Jimi Giannatti
Christopher Nolan’s The Dark Knight taught us that you either die a hero or survive long enough to see yourself become the villain. The members of Jimmy Eat World have a sunnier take on that bleak wisdom, having become alt-rock heroes and survived long enough to see the musical trend they helped popularize — emo-pop-punk — come around again.
It’s been a whopping 23 years since the Arizona-based foursome released its first album and 15 since they blitzed alt-rock radio with Bleed American, their third and breakthrough disc. Now, they are releasing their ninth album, Integrity Blues, which hits stores 10 days after they play an Oct. 11 gig at the Barrymore Theatre.
Rick Burch, the band’s longtime bassist, still recalls the experience of having Jimmy Eat World’s first single — the title track from Bleed American, yanked from radio playlists in the wake of the 9/11 attacks, due to its suddenly unfortunate title. The silver lining? It opened the door for the band’s defining hit, “The Middle,” and catapulted Jimmy Eat World into pop-culture immortality. Burch cites the band’s 2002 appearance on Saturday Night Live (hosted by Cameron Diaz!) as a career highlight, as well as a 2013 concert at Brixton Academy in London, during the band’s Damages tour.
“If you would have asked us 23 years ago if we thought we’d still be out here kicking, I would have said ‘You’re crazy, man, no way,’” says Burch, calling from Arizona. “But every time we’ve gotten to a new country, a new town, that’s been a motivator. That’s how we got started. We wanted to go play in California, then in Texas, in Colorado. We just kept making our loops bigger and bigger.”
The band took a full year off from making music together before reuniting to write Integrity Blues, an 11-song collection of tunes about subjects — love and longing, accepting life’s curveballs — as familiar to Burch and company as their own road-worn skin.
“It’s a current snapshot that includes everything we’ve done in the past,” says Burch. “We really wanted to stretch and challenge ourselves, but we didn’t totally derail ourselves to do it.”
You can hear it in an anthem-rock tune like “Get Right,” with driving guitars and yearning lyrics that sound like they could have fit perfectly into the setlist from Futures, the band’s second album. But Integrity Blues also pushes Jimmy Eat World in a few new directions.
“We were very conscious about letting a song go where it wanted to go,” he says of the album’s production. As an example, he points to “Pass the Baby,” a tune that shifts tone three different times over the course of its five-plus minutes.
“It starts tight and close, and then it has a drifty feel and then a feeling of madness at the end,” Burch explains. “It’s based on an interesting idea we’ve been kicking around for a long time, and now we were finally able to fulfill it.”
Regardless of how the new album and tour connect with old and new fans, Burch isn’t ready to say whether Jimmy Eat World’s in the middle of its career or closer to the end.
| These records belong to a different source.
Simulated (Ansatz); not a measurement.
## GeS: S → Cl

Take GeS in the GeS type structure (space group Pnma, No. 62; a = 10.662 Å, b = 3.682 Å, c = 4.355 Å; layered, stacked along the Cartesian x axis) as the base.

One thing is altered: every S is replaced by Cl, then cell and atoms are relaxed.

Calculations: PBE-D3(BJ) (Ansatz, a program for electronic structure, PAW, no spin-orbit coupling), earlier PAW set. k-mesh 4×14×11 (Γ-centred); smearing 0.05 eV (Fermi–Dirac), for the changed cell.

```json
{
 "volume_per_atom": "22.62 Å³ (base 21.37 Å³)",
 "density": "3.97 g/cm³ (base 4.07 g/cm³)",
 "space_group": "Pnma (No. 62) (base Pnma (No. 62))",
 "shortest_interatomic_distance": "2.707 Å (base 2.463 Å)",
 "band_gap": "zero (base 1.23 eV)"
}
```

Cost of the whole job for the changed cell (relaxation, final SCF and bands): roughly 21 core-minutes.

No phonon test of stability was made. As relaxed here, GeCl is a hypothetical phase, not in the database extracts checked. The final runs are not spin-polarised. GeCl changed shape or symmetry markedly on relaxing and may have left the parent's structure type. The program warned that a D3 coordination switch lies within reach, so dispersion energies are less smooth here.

“We’re not putting any expiration date on ourselves,” says Burch. “We’ve survived this long by setting short-term goals, taking it album by album. If it’s not feeling right, we won’t flog a dead horse, but at the same time, if Jimmy Eat World ceased, we’d all still find ways to do music.”
As a fortuitous aside, the band’s label has paired with Madison’s Strictly Discs to offer fans who pre-order Integrity Blues on vinyl or CD at the Oct. 11 show an added bonus: a voucher to pick up a seven-inch vinyl of the album’s first single, “Sure & Certain” backed with a non-album track called “My Enemy."
Editor's note: This story was corrected on Oct. 5 to clarify the Strictly Discs offer.